Thursday, April 16, 2026

Rental Family Movie Review

Rental Family (2025)

Rent Rental Family on Amazon Video (paid link)
Written by: Hikari & Stephen Blahut (screenplay)
Directed by: Hikari
Starring: Brendan Fraser, Takehiro Hira, Mari Yamamoto
Rated: PG-13
Watch the trailer

Plot
An American actor in Tokyo struggling to find work lands an unusual gig, working for a Japanese "rental family" agency, playing stand-in roles for strangers. He rediscovers purpose, belonging, and the beauty of human connection.

Verdict
This is a touching story about loneliness and the need to connect. It's not surprising that a service exists to provide people for events, milestones, and companionship. A struggling American actor finds what he was missing while in Japan by working for this company, but unfortunately relationships where one person is paid are unsustainable. The line of pretending for a job and being genuine soon blur, but that doesn't stop feelings being hurt. As a parallel, even he is using one of the oldest services to provide companionship.
Watch It.

Review
Phillip (Brendan Fraser) is an American actor in Tokyo looking for work. His burgeoning career never quite took off. Even beyond the cultural difference, he doesn't fit in. He gets a job to play a "sad American" at a funeral, but he's late and disruptive. He's shocked to realize the deceased isn't dead. This was a special performance.

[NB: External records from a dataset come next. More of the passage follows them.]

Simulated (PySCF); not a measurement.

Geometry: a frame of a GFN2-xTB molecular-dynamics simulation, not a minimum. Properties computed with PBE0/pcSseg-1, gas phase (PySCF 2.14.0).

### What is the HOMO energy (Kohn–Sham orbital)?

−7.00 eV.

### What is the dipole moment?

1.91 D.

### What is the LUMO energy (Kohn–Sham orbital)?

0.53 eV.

Phillip is approached by the owner of Rental Family who wants to contract him as their token white guy to fill various roles. The company's clients stage fake events to create an experience. Sometimes they hire actors to avoid a harsh truth. If you're lonely, you can just hire some to play a part in an effort to make your life more complete.

Brendan Fraser plays Phillip

Phillip's first gig is playing a husband in a fake wedding for a woman whose family doesn't accept her partner. He's the one that gets cold feet, hesitant to intervene in people's lives. At the end of the event, he realizes this was the only way for the woman to please her family while avoiding their rejection of her and her partner.

For an actor, this really is the role of a lifetime. The stakes are high, and there are no second takes. Phillip doesn't like messing with people's live, but he's been struggling for work and needs the job.

His next role as a father is challenging as he's playing a deadbeat that has returned years later after abandoning his family. The mother thinks that having both parents will help her daughter Mia get into a private school. Phillip grows closer to Mia, there's no way he wouldn't. He gets an offer for a television show, and he passes so he can continue playing dad.

At the beginning of the movie Phillip would look out the window of his apartment seeing neighbors and feel lonely. They had friends and a family, something he lacked. With this acting job, he has a connection to people even if it's a relationship built on false pretenses. When his role ends, after Mia gets in the school, Phillip doesn't want to stop. He cares for his clients, seeing them as family.

Brendan Fraser, Shino Shinozaki play Phillip, Hitomi

Now lacking a connection, Phillip continues a job that has ended, accompanying former actor Kikuo on a visit to his hometown. The problem is that the man's daughter that hired Phillip had already forbade it.

The whole endeavor crumbles. The company was messing with people's emotions, but it would have stumbled much earlier with the nature of the business. It's too easy to get attached. That happened to Phillip from the very beginning. But it's also easy to believe a service like this could exist. People are lonely and want a connection. As the world has become bigger and more connected, individual communities have become smaller. This movie explores the need for connection. Even Phillip hired a professional with which to spend time, paralleling her job and his. With a prostitute, there's no illusion about the personal and professional boundaries. When that line blurs is when people get hurt.

While Phillip gets in trouble, the other employees of the company rally to exonerate him. Changes are made at the company, but it wouldn't prevent what happened with Phillip getting too close. The company provides a service people obviously want, but the instances we saw was one person buying the service for someone else. That's when the morality blurs; when someone is unaware of the circumstances and the inherent deceit. Fixing that, this isn't any different that Phillip hiring a companion.